Thursday, 21 June 2007

Hardware Replacement Lifecycle

How do you replace your hardware? I've always thought a sound technology replacement lifecycle is essential. Brand new arrays are great. You can't wait to get them in and start using the hardware and before you know it, they are starting to fill up. If you didn't order a fully populated array (and if we are buying DMX-3, then that's almost a certainty) then you might extend it a few times with more disks, cache and ports.

But then the free maintenance period starts to loom. Nobody wants to think about the hassle of getting out that old array. Maintenance kicks in and before you know it, you're paying charges on hardware you want to replace.

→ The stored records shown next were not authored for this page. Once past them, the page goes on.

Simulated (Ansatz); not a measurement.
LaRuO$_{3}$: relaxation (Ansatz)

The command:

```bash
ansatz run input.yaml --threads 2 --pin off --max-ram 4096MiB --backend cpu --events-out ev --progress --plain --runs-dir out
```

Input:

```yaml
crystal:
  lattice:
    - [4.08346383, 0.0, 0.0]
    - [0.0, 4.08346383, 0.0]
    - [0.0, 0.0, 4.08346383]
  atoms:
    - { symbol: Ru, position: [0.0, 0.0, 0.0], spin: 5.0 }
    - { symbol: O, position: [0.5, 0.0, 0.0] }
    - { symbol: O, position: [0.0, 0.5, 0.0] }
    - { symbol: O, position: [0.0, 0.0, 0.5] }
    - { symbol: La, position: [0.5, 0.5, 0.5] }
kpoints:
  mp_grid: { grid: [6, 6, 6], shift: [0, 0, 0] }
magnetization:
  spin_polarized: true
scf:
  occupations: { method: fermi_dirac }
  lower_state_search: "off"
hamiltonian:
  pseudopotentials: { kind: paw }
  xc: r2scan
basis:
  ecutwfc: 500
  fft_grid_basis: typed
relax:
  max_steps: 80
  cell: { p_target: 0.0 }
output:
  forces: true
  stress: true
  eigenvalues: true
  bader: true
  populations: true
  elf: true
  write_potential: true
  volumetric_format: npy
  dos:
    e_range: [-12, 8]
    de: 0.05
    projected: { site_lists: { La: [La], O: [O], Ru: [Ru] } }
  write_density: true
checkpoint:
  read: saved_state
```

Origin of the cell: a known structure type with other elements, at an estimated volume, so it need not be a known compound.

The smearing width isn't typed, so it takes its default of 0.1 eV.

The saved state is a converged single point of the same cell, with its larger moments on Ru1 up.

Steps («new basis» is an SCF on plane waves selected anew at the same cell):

In some respects it's a bit like using a credit card. You tell yourself you absolutely won't use it for credit. You'll pay the balance off each month, but then something comes along that you just must have (like that shiny new plasma screen) and you think; "I can pay that off over a couple of months, no sweat". But then you're hooked and paying interest which you never wanted to pay.

Although it's hard, it is essential to establish a hardware replacement strategy. There are lots of good reasons for shipping old hardware out:

  • you will have to pay maintenance
  • there may be compatibility issues
  • parts may become difficult to locate (e.g. small disk sizes)
  • the vendor may end support
  • power/cooling/density pressures may increase
  • no new features will be developed for non-strategic hardware

So here's my plan. Agree a replacement schedule and stick to it. Firstly you keep your risk exposure to a minimum, but also you'll have the vendors knocking at your door as they will know you are in the market for new equipment. Users of the array can also be notified of the lifecycle and be made aware ahead of time of the refresh cycle. Imagine a 4-year hardware lifetime. An example timeline could be;

  1. Year 0 to the end of Year 3- GREEN: the array is a target for new allocations. The array is a target for maintenance upgrades on a regular basis (say 3-6 months, depending on release cycles)
  2. Year 4, first half - AMBER: the array is still a target for adding storage to existing hosts on the array. No new storage/ports/cache will be added to the array. No new hosts will be added to the array. Maintenance on the standard cycle still continues.
  3. Year 4 second half - RED: the array is a target for active migrations. Servers requiring new storage are forced to move off the array in order to receive their storage. Servers are scheduled to be moved to a new array within the 6 months. No new maintenance other than emergency fixes are to be applied.
  4. Year 4 end - BLUE: the array is empty. Maintenance is terminated. The array is decommissioned and shipped out.

There's an obvious flaw in this policy - new hardware has to be on the floor during the last 6-12 months of the term to make it work. But, in any event, that has to happen anyway; either you get a new array in early, or you pay maintenance on the old hardware as you deploy a new array and migrate to it.

It may be that vendor hardware releases dictate that the 4 year term is shortened or increased to ensure the latest technology can be put on the floor. That could be an issue depending on the terms of maintenance for existing equipment, however getting that sorted is just a case of getting the right commercial arrangement.

What do you do?

2 comments:

Marc Farley said...

The storage product lifecycle is one of the key rationales for having a virtualization strategy. Virtualizing storage targets, coupled with automated data migration from old to new storage can take a lot of pressure off the transition process. There may be opportunities to use less expensive or re-purposed storage during year four so end users don't have to deal with restrictions on their projects. All this depends on the capabilities of the virtualization system, of course.

In an EqualLogic environment (I work for them) - subsystems can be upgraded with higher capacity drives during the product lifecycle. This happens without any downtime using the virtual paging capability of the systems (pages are moved from your production storage system to a temporary system and then moved back to the upgraded system ). Considering that drives are the component most likely to fail, its possible to get longer life from a subsystem that way. It doesn't keep you from having end of life scenarios, but it makes them less frequent. There's a lot more to the page-based architecture that I won't go into now, but the long and short is that end of life is much more graceful.

Chris M Evans said...

Marc, thanks for the post, I'd be interested in learning more about your products and the page-based architecture.